The majority's reasoning would seem to support the notion that Rose would have eighteen months remaining under the implied condition of good behavior without the administrative requirements of probation.
As if anticipating this inconsistency, the majority states that “[r]egardless of the strings attached,” Rose was not burdened, no matter what his status was upon the completion of his parole. This declaration ignores our existing holdings on extensions of probation. We previously have held that the state and the defendant may not enter into an agreement to extend the defendant's period of probation beyond that period imposed by the sentencing justice. State v. Traudt, 679 A.2d 330, 331 (R.I.1996). We have also held that a trial justice is not cloaked with the authority to extend a defendant's period of probation because the statute does not grant this specific power. State v. Rice, 727 A.2d 1229, 1231 (R.I.1999). Further, we have stated that the trial justice does not possess the statutory power to amend a sentence and that he is “bound by the terms of that sentence.” Id. The majority now appears to hold that this Court may extend a defendant's probation. However, the majority cites no authority, judicial or legislative, to support its position that defendant's period of probation may be extended beyond the twelve-year period fixed by the trial justice.

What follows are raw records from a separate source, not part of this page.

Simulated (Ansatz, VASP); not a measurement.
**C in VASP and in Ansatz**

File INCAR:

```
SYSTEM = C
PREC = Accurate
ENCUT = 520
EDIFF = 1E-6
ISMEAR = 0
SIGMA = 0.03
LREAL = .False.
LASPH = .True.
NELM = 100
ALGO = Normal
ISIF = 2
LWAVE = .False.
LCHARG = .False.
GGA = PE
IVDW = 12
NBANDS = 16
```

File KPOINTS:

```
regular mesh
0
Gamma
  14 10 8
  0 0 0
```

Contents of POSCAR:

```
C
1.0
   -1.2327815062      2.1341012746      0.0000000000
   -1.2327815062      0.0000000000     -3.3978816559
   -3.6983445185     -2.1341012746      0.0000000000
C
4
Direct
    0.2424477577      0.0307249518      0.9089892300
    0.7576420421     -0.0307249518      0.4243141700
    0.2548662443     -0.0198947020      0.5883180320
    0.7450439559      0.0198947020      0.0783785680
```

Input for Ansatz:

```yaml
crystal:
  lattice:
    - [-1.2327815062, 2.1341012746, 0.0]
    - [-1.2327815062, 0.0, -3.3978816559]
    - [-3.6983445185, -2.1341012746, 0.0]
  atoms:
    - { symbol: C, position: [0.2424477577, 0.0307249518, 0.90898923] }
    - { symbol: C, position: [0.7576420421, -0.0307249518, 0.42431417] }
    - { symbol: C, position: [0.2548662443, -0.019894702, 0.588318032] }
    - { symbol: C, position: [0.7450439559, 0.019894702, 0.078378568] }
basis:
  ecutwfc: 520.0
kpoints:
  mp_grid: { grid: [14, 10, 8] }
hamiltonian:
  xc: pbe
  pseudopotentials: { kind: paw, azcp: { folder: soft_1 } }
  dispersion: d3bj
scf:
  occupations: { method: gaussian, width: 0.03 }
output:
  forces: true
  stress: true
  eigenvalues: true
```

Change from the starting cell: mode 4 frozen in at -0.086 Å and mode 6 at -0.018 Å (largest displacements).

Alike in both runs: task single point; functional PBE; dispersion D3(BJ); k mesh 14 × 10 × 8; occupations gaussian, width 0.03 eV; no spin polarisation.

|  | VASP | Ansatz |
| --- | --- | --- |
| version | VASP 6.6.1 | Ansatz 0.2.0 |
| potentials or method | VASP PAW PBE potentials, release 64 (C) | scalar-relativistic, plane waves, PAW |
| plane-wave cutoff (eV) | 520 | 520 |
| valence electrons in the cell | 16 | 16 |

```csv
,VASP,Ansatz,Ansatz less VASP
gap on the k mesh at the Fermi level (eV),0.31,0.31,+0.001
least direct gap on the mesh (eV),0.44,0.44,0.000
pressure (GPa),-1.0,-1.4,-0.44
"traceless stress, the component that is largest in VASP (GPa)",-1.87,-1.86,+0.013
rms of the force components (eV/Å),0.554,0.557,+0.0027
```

According to the DOC's website those persons on probation must satisfy the following requirements:
“Probationers are supervised by a DOC Probation & Parole Officer. * * * Everybody on probation must follow the general conditions of probation, including reporting to the [probation officer] as required; not breaking any laws; not traveling or moving out of Rhode Island without advance approval; advising the [probation officer] of any change of address immediately; and so on.” Department of Corrections, Probation and Parole FAQ <http:// www. doc. ri. gov/ probation/ faq. php> (last visited Feb. 7, 2014).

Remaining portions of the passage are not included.